It's Spring Break! Sadly, that's markedly less exciting when you're 31 years old and revising article drafts.
Nonetheless, it does present a good opportunity to do a roundup.
* * *
Kate Manne has an incredibly powerful essay on sexual violence, the struggles over reporting it, and why men get away with it. It follows on Martha Nussbaum's revelation, in a lecture last year, that she was sexually assaulted at 20 years old by a famous actor and her explanation for why she didn't report it. This is a must-read.
A neat looking art exhibit by Indian Jewish artist Siona Benjamin.
Truly every dark cloud has a silver lining: Donald Trump's army of internet trolls is in a state of panic over the upcoming rollback of internet privacy protections.
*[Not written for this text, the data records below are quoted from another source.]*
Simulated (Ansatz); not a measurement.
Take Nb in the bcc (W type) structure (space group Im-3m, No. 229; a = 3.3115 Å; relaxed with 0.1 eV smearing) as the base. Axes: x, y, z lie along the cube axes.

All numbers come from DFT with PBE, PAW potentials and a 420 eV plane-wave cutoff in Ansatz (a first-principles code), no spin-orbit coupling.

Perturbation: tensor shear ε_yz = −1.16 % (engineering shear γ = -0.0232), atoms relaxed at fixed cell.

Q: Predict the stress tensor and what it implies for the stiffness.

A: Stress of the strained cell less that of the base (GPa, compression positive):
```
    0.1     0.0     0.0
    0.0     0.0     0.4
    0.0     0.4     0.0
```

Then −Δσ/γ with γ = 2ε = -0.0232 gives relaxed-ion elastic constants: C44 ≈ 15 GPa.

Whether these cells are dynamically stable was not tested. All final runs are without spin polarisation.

Hungary's right-wing government looks to try to close the Central European University. CEU was founded by George Soros, and if what the Hungarian right says about Soros sounds familiar, that's because it's identical to what the American right says about him. And if talking about shadowy international Jewish financiers threatening our way of life sounds a wee bit antisemitic when Hungarians do it, well, thank God for American exceptionalism.
Mayim Bialik and Emily Shire on Zionism and feminism (it's the latest salvo in this whole thing).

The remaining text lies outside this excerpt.